One simple alternative is to use inline accessor functions.
Compiler Explorer example for Cortex-M3.
Because of the various issues with packed and/or unaligned structures, I do tend to use such accessors instead of structures, when transferring information. (I do use packed structures, often with anonymous unions as in the above example, for example for type punning and to simplify access to memory-mapped peripherals. In other words, I'm not saying one thing is bad and another is good, I'm only describing my preferred tool choices here.)
Because pointer arithmetic is not well defined for void pointers, I find it easiest to use an
unsigned char pointer to the beginning of the buffer, even though the inline accessor functions do take a void pointer, i.e. their interface is basically
type get_type(const void *const ptr), or occasionally
type get_type(const void *const ptr, const unsigned char byte_order_change), where each bit
i in
byte_order_change corresponds to swapping 2
i-byte groups, allowing run-time adaptation to different byte orders (in files or messages) based on known prototype multibyte values. (For each type requiting 2
k bytes of storage, there are also 2
k possible byte orders, even though two –– in order of ascending or descending mathematical significance, i.e. little or big endian –– are normally encountered.)
(Note that in C function declarations,
static ≡
static inline. I personally have the habit of marking internal/local functions as
static, and accessor functions as
static inline, that's all. It helps in code maintenance, as it helps me structure the code better, and reduces the cognitive load with the ubiquitous
"hey, what does this
function do?" moments.)
I suspect, but have not verified, that
typedef struct {
union {
uint16_t u16;
int16_t i16;
};
} __attribute__((__packed__)) unaligned_16;
typedef struct {
union {
uint32_t u32;
int32_t i32;
float f32;
};
} __attribute__((__packed__)) unaligned_32;
typedef struct {
union {
uint32_t u64;
int32_t i64;
double f64;
};
} __attribute__((__packed__)) unaligned_64;
on current C compilers does yield 16-, 32-, and 64-bit number types one can use for unaligned accesses safely, with the extra "cost" of having to type
(normal reference to structure member).i32 or whatever subtype one wants.

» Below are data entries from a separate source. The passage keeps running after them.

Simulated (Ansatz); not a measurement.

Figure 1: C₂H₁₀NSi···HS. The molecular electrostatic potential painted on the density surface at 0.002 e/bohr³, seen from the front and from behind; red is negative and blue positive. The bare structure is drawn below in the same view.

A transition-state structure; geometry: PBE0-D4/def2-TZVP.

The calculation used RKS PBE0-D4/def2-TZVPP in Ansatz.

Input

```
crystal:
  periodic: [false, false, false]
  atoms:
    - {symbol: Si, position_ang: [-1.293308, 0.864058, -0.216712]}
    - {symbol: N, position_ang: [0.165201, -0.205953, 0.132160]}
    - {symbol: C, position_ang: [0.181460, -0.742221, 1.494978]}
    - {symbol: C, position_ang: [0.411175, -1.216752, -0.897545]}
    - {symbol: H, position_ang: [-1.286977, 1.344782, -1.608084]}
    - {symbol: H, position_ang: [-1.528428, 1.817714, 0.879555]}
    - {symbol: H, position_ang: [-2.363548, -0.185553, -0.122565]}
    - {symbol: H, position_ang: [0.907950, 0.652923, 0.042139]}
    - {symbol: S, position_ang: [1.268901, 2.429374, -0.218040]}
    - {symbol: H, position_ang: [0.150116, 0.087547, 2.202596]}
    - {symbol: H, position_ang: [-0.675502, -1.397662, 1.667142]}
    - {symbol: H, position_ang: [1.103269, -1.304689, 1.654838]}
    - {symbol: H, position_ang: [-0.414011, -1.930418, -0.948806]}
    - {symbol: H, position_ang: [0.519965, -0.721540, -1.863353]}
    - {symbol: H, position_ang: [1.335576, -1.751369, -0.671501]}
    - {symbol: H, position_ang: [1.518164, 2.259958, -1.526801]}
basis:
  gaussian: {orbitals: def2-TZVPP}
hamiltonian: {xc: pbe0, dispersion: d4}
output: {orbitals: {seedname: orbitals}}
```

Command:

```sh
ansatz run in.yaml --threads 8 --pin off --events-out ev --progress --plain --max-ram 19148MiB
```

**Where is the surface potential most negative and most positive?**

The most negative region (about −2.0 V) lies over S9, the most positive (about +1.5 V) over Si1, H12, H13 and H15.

In other words, instead of using a packed structure with standard types, you can use a structure with unaligned members, defined as packed structures with effectively just one member. (I need type punning between types of the same size so often that I prefer to bake that in to these 'single effective member packed structures', as they cost nothing. Even if you used a single member, you'd still need to refer to that member; the anonymous union just lets you type-pun at that time if you wish.)
(EDITED to clarify: the above still requires global and static structures to be accessed via a temporary pointer. Just declaring static or global structures with aforementioned
unaligned_nn type members does not stop the compiler from combining accesses to their members; as the static or global declaration effectively "neutralizes" the
packed attribute.)
With C11
_Generic, this could be extended to a macro that expands to an accessor call ensuring exactly one unaligned-safe access is done to the parameter object, i.e.
typedef struct { int a, b; } MyStruct; MyStruct *src; MyFn(UNALIGNED_DEREF_ONCE(&(src->a)), UNALIGNED_DEREF_ONCE(&(src->b)));although folding the address-of into the macro would shorten the code (but "violates" the normal passing-by-value logic in C):
MyFn(UNALIGNED_ONCE(src->a), UNALIGNED_ONCE(src->b));The idea is that
_Generic is used to choose the size, byte order, and return type, by choosing a specific inline accessor function. The inline accessor functions take a pointer to the object whose value they need to return. For native byte order types, they cast that pointer to a (
volatile) pointer to the suitable packed structure type, and obtain the value.
As to why the "exactly one access", that (in conjuction with the C abstract machine rules) should ensure multiple unaligned accesses are not folded into a single access. You ensure that (as much as one can in C, without resorting to assembly) by having the accessor function use a pointer with
volatile type to the anonymous union structure type. The reason for it working is that the parameter to the accessor function is not volatile itself. This behaviour is not dictated by the C standard in any way, and is just a consequence of how current compilers implement the abstract machine described in the C standard, and specifically how they perform optimizations (especially at the abstract syntax tree level).
For non-native byte order types with "exactly one access",
volatile is replaced by a memory copy to an array of
unsigned char (or a structure with/or union that contains the desired type and an array of unsigned char); the unsigned char array is permuted according to the byte order change, and then the resulting type is returned via type-punned union access.
In any case, personally prefer a nested structure of single-member unaligned/packed structures instead, i.e.
typedef struct { unaligned_32 a, b; } MyStruct; MyStruct *src; MyFn((src->a).i32, (src->b).i32);noting that whether
MyStruct is declared packed or not is irrelevant here; it is the
members that are declared "unaligned". This is as close to
*(type)__builtin_unaligned(pointer) I can currently get. (EDITED to add: the use of a pointer for the access is mandatory. If you declare
MyStruct foo; then calling
MyFn(foo.a.i32, foo.b.i32) may lead to combined loads. To fix, use
const volatile MyStruct *src = &foo; and
MyFn((src->a).i32, (src->b).i32);.)
Experimenting
with this on Compiler Explorer suggests this works for all the compilers that it supports –– although I only tested a few examples I personally care about, and would thus appreciate a heads-up if anyone finds a counterexample (an architecture where the above, or the test example, fails to generate safe-unaligned-access code). The only non-standard feature needed is the
packed attribute support.